Accumulating / Collecting Errors via ErrorListener to handle after the Parse

Question

The ErrorListener mechanism in Antlr4 is great for logging and making decisions about syntax errors as they occur during a parse, but it can get better for batch error handling after the parse is finished. There are a number of reasons you might want to handle errors after the parse finishes, including:

we need a clean way to programmatically check for errors during a parse and handling them after the fact,
sometimes one syntax error causes several others (when not recovered in line, for instance), so it can be helpful to group or nest these errors by parent context when displaying output to the user and you can't know all the errors until the parse is finished,
you may want to display errors differently to the user depending on how many and how severe they are, for example, a single error that exited a rule or a few errors all recovered in line might just ask the user to fix these local areas - otherwise, you might have the user edit the entire input, and you need to have all the errors to make this determination.

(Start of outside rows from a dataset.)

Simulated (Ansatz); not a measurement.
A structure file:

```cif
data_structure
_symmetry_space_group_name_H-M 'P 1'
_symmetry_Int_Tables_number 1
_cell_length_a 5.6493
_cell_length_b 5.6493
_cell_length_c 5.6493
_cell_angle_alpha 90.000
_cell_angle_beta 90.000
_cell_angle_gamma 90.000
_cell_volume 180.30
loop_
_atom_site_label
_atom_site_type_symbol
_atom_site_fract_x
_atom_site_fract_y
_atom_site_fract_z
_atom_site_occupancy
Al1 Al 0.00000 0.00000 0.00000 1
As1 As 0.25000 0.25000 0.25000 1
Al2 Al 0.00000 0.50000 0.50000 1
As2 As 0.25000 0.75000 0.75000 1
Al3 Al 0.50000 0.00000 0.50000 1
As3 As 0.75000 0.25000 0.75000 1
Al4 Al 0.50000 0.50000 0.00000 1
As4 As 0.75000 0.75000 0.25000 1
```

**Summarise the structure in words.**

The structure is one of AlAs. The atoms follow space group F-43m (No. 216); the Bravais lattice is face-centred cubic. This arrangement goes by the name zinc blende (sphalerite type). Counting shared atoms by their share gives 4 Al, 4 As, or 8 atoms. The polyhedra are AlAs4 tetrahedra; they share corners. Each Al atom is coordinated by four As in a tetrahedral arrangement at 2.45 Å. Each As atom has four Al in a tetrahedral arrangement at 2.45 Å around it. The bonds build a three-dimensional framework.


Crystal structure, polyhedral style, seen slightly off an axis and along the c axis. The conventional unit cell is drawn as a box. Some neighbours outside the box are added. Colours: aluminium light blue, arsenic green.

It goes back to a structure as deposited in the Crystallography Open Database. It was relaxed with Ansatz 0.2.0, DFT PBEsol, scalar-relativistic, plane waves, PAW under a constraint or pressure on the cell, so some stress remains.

The bottom line is that we can be smarter about reporting and asking users to fix syntax errors if we know the full context in which the errors occurred (including other errors). To do this, I have the following three goals:

a full collection of all the errors from a given parse,
context information for each error, and
severity and recovery information for each error.

I have written code to do #1 and #2, and I'm looking for help on #3. I'm also going to suggest some small changes to make #1 and #2 easier for everyone.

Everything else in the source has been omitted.